Add ZstdCompressor
Alternative to #149
This implementation supports multithreaded compression and decompression, and also supports the checksum option.
ChunkCodecLibZstd is being added as a direct dependency instead of a package extension, because Zarr.jl already depends on zstd through blosc.
One thing to note is that ChunkCodecLibZstd needs Julia ~~1.11~~ 1.10, and the ChunkCodec API is still experimental. Any suggestions for improving the API would be helpful.
Pull Request Test Coverage Report for Build 14317383070
Details
- 5 of 13 (38.46%) changed or added relevant lines in 1 file are covered.
- No unchanged relevant lines lost coverage.
- Overall coverage decreased (-0.6%) to 85.461%
| Changes Missing Coverage | Covered Lines | Changed/Added Lines | % |
|---|---|---|---|
| src/Compressors/zstd.jl | 5 | 13 | 38.46% |
| <!-- | Total: | 5 | 13 |
| Totals | |
|---|---|
| Change from base Build 13680422725: | -0.6% |
| Covered Lines: | 917 |
| Relevant Lines: | 1073 |
💛 - Coveralls
very much looking forward to both Zstd and the multithreading it brings. are there tests we could add to this PR to ensure it is thread safe?
#181 would add some basic round trip tests, which should cover all the code in this PR.

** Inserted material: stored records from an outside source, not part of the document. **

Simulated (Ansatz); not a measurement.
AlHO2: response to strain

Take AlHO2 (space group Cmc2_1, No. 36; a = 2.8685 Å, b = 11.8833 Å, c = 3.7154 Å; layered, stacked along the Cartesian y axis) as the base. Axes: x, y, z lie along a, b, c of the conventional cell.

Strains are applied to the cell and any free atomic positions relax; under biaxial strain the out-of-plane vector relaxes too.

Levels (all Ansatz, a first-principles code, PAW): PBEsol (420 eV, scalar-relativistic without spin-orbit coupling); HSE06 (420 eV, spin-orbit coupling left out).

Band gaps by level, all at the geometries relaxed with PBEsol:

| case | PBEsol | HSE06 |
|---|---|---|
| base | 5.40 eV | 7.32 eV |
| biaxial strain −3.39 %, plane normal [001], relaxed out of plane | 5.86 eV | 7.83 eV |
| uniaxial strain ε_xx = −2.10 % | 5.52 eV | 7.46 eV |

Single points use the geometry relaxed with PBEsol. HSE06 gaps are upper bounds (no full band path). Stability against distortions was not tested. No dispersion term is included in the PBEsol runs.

I'm not sure how to test if this is thread-safe, but in ChunkCodecLibZstd, there is no global state being mutated, and the underlying C library is supposed to be safe to use in multiple threads.
Since this requires Julia 1.11 anyways, could we make this into a package extension and an optional dependency instead of a hard dependency?
The main advantage for the merge strategy here is that we do not make Zarr.jl require Julia 1.11. I would at most be more comfortable making it require Julia 1.10.
I'm happy to accept a PR to ChunkCodecLibZstd.jl to support Julia 1.10. Currently, the only 1.11 feature I am using is the public keyword. But is there a need to install the latest version of an in-development package on an old version of Julia?
If the in-development package is "Zarr.jl", then yes. Julia 1.10 is the current long-term-support release, and I would expect upcoming releases of Zarr.jl to support Julia 1.10 for some time. Making "ChunkCodecLibZstd.jl" a mandatory dependency of Zarr.jl would prevent that. I am less concerned about support for Julia versions prior to Julia 1.10.
For "ChunkCodecLibZstd.jl", dependence on Julia 1.11 is less of an issue as long as it is only an optional dependency of Zarr.jl.
Compat.jl could be used to address the Julia version dependency. However, I still prefer codecs as optional dependencies when possible. If a convenience package, ZarrUniverse.jl for example, is needed that loads Zarr.jl and all optional dependencies, that would not be hard to accomodate.
I will send a pull request.
if it's just public then it's as simple as @compat public foo, bar instead of public foo, bar. unnecessarily restricting version compatibility is a p.i.t.a. please make this change!
PR for using Compat.jl for public: https://github.com/nhz2/ChunkCodecs.jl/pull/31
PR for making ChunkCodecLibZstd an optional dependency: https://github.com/JuliaIO/Zarr.jl/pull/183
I started to test the ZarrUniverse idea here: https://github.com/mkitti/Zarr.jl/tree/mkitti-zarr-universe/lib/ZarrUniverse
using Pkg
Pkg.add(url="https://github.com/mkitti/Zarr.jl", rev="mkitti-zarr-universe", subdir="lib/ZarrUniverse")
or
] add https://github.com/mkitti/Zarr.jl#mkitti-zarr-universe:lib/ZarrUniverse
I've updated the PR. It should work with Julia 1.10 now. Also, the new decode! function throws a DecodedSizeError if the decoded size is too small or large, which cleans up the error handling.
This should be thread safe because it creates a new context for each compression and decompression call.
I understand that @bjarthur has tested these changes under a multithreaded context. It would be great to see a test for this in the test suite.